Cafcass is cutting almost seventy jobs under a restructuring plan designed to balance their budget following the rise in care demand since the Baby P case.

Sixty six back office posts, including those of three corporate directors, are to be axed while eighteen jobs are to be created.

The restructure is expected to generate £2.7m in efficiency savings by mid-way through the 2010-11 financial year, which will be reallocated to frontline service delivery.

Anthony Douglas, Cafcass' Chief Executive commented: "Cafcass has a duty to protect the frontline services we offer children and families in need of support. Rising demand in both care cases and latterly in private law has meant that costs have escalated. We need to safeguard more children and families as well as balance our budget. This unfortunately means that we will need to cut some posts in our corporate centre.

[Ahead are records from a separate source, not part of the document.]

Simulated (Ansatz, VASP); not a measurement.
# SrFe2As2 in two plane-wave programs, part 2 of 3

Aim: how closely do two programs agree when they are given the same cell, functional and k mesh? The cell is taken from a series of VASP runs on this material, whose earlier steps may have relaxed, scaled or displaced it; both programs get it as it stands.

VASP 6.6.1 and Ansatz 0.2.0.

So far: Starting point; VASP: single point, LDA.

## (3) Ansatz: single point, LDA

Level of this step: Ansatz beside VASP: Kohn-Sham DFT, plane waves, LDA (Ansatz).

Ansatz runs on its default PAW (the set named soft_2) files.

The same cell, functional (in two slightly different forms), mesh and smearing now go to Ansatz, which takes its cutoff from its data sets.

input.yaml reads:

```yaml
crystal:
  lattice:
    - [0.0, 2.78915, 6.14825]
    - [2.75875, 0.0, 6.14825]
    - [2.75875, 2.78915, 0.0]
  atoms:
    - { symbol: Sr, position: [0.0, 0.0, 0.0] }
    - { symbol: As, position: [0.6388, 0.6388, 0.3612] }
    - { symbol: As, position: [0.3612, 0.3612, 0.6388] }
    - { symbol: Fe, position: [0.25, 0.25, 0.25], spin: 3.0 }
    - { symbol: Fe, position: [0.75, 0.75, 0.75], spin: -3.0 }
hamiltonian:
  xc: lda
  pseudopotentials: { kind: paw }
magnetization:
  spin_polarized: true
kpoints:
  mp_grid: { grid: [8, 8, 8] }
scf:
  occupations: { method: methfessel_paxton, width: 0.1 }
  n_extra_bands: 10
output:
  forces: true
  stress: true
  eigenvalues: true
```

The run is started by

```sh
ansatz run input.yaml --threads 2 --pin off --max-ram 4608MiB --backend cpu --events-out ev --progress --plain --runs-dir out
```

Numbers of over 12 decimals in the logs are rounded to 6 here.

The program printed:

"This restructure and our new operating priorities, along with the President's Interim Guidance, will help us to offer a safe minimum service to every child referred to us. We would love to do more, but as it is, the independent oversight of vulnerable children going through the family courts we offer in England and Wales (via Cafcass Cymru) remains the strongest such system in the world.

"Even if we have less time per case, we will do our utmost to make the time we do have count," he added.

Nationally care demand in the nine months to August 2009 is up 53.7% compared to the same period in the previous year. Private law case requests from courts in June 2009 were the highest ever recorded for a single month while the rise in applications by local authorities looks set to continue for many months yet, according to local authority projections.

Cafcass have reduced the number of unallocated section 31 cases in London from 411 in August 2009 to 151 this month as an unprecedented number of staff have requested to stay on beyond retirement age.

However, Ian Lawrence, the Assistant General Secretary of Napo, the union that represents Cafcass staff, told Newswatch that the union strongly opposed the cuts, and was critical of the way in which the plans were announced without prior negotiation with trade unions. He also said that while Napo agreed wholeheartedly with Cafcass' duty to protect frontline services to children and families in need of support, it had taken the organisation too long to recognise the real situation faced by hard pressed practitioners.

He went on to say that money which was needed on the front line had been misdirected to the centre against Napo advice creating a "Londonised bureaucracy" as opposed to the deployment of these senior managerial posts out into the network where the expertise was most needed.

Napo is seeking to negotiate a no compulsory redundancy agreement at forthcoming talks taking place later this month.